Being successful with football in general (don't go pointing out anomalies because there obviously are some) has to do with spending a lot of money. The largest athletic budgest are typically the successful football schools.

Here are the athletic budgets for most of the schools in the big six conferences, http://www.sportsbusinessdaily.com/Journal/Issues/2011/08/22/In-Depth/Budgets.aspx

In the ACC UConn's $64 million athletic budget would place it right up near the top while in the Big Ten it would be almost rock bottom only above Indiana and way behind OSU, Michigan and Penn St.

If UConn were to get a serious injection of money into the atheltics budget I'm certain they would be most competitive in college football.
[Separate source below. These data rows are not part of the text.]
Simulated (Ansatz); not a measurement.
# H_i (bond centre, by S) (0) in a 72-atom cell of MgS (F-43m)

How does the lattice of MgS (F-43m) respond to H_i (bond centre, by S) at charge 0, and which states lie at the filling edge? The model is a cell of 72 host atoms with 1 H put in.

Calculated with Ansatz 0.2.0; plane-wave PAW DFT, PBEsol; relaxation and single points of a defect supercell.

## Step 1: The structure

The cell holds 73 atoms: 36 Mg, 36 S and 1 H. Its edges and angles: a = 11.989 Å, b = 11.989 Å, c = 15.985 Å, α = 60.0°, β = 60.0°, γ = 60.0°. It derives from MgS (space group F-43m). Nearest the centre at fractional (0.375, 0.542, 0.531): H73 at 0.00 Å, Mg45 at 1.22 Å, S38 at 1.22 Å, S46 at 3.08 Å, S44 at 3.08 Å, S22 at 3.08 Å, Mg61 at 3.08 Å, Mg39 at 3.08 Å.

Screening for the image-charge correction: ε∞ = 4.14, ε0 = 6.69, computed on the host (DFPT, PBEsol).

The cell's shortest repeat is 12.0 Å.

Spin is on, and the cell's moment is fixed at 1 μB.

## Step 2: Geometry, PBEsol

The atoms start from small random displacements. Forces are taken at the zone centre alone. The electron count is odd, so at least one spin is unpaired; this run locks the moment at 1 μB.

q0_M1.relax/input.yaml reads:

There's a correlation. Just like studying for a test. The more you study, the better you do. The more money you put into a program, there is a great chance the program will see success on the field.
 
With the ground breaking due soon for the bball practice facilities, UConn has the facilities.
If they sign up Coach Ollie for the long term, they will have coaching stability.
I would much rather see UConn in a basketball conference with the Catholic 7 from the big East plus Philly's big five ...add Xavier and it would be a strong basketball conference with regional ties and reasonable travel expenses. Football could compete well in the MAC.
Better IMO than staying in a conference with teams spread over the full spectrum of the 48 states with no history or propensity to develop rivalries...e.g. Tulane, Boise, SDSU, UCF, USF, E. Carolina etc

I was never trying to imply UConn did not have the facilities, whatever they lacked they more than made up with a HOF coach. I was commenting on why the Catholics faded as football grew.
 
I was never trying to imply UConn did not have the facilities, whatever they lacked they more than made up with a HOF coach. I was commenting on why the Catholics faded as football grew.
I tip my hat off to you.
 
I wonder how many people said the same thing about UConn basketball when we joined the Big East?
Actually nobody really did. In the early Big East years UConn was a middle of the road team. If the NCAA tourney had as many bids as it does now, UConn would likely have earned at least 1 or 2 more. Nobody really expected UConn to win National Championships but UConn wasn't terrible either. That came later. But to be fair, I really don't think anyone really expected the Big East to be as good as it actually became. I mean the members were mostly good programs, but I don't believe any had actually won NCAA titles. There were a couple of NIT titles among the group from back in the day when the NIT was considered equal, maybe even more than equal to the NCAA. Providence and St Johns both had NITs form the late 1950s or 60s. BC had been to an NIT final. Villanova had been to a Final Four (which was vacated). Syracuse had claimed a poll title back in the 1920s or 30s. UConn was probably a little big behind PC, BC, but not that much. the conference was good but it wasn't until Ewing at Georgetown, and the 1985 season where 3 of the Final Four teams were from the Big East and the 4th, BC, lost its Elite Eight game in OT that people really began seeing the Big East as the one we think of today. By that time UConn had already declined mostly. But in the early years, while not a power, the Huskies were a mid-pack program.
 
Actually nobody really did. In the early Big East years UConn was a middle of the road team. If the NCAA tourney had as many bids as it does now, UConn would likely have earned at least 1 or 2 more. Nobody really expected UConn to win National Championships but UConn wasn't terrible either. That came later. But to be fair, I really don't think anyone really expected the Big East to be as good as it actually became. I mean the members were mostly good programs, but I don't believe any had actually won NCAA titles. There were a couple of NIT titles among the group from back in the day when the NIT was considered equal, maybe even more than equal to the NCAA. Providence and St Johns both had NITs form the late 1950s or 60s. BC had been to an NIT final. Villanova had been to a Final Four (which was vacated). Syracuse had claimed a poll title back in the 1920s or 30s. UConn was probably a little big behind PC, BC, but not that much. the conference was good but it wasn't until Ewing at Georgetown, and the 1985 season where 3 of the Final Four teams were from the Big East and the 4th, BC, lost its Elite Eight game in OT that people really began seeing the Big East as the one we think of today. By that time UConn had already declined mostly. But in the early years, while not a power, the Huskies were a mid-pack program.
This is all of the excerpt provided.